I am using opencv 3.4.9 I built it using CUDA. It works well.
Now I am try to use cv::cuda::blur function I get blur is not a member of cv::cuda.
cv::cuda::threshold works but cv::cuda::blur gives me the error.
I suspect I am missing a header file but can’t seem to find the right one.
On a similar not if I take 2 cv:cuda:GpuMat and add, subtract or multiple them it tells me the I can’t seem to do that, This also seems like an include issue.
I am moving the code from using cv::blur to cv::cuda::blur. I am am still relatively new to opencv so your comment about the box filter does not mean anything to me.
The post refers to a gpu which is 3 generations older than yours which is back of the envelope nearly 7 times slower. If you read the comments below someone with a faster gpu 770 achieved faster times and proposed that the memory bandwidth was the issue. Whilst I am not convinced that it is just the memory bandwidth in his case I would suggest it is the GPU performance.
Anyway to put that post in context using his timings ~12ms you can see that unless something in the codebase has changed for the worse ~450ms is way out (even if the image type is different), that is with a 7 times faster gpu and a possibly 9 times smaller image.
As @crackwitz mentioned and the post you linked to (first run 1.7 secs vs 12 ms) you are timing the first run (one time only cost) on the gpu where initialization including the creation of the cuda context happens. This is always orders of magnitude slower than subsiquent operations. Additionaly if you pass an empty GpuMat as the destination that memory will also get allocated during the call slowing things down even more.
[==========] Running 1 test from 1 test case.
[----------] Global test environment set-up.
[----------] 1 test from Sz_Type_KernelSz_Blur
[ RUN ] Sz_Type_KernelSz_Blur.Blur/17, where GetParam() = (1280x1024, 32FC1, 7)
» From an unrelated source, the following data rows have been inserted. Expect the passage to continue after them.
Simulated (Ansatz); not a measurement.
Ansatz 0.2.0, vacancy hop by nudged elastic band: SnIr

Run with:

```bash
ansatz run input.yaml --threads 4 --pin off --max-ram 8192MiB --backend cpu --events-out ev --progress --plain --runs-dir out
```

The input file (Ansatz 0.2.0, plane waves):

[ PERFSTAT ] (samples=100 mean=0.92 median=0.93 min=0.86 stddev=0.04 (4.8%))
[ OK ] Sz_Type_KernelSz_Blur.Blur/17 (185 ms)
[----------] 1 test from Sz_Type_KernelSz_Blur (188 ms total)
[----------] Global test environment tear-down
[==========] 1 test from 1 test case ran. (190 ms total)
[ PASSED ] 1 test.
This takes 0.92 ms on a GTX 1060. Can you compare the times you get for this to check they are quicker?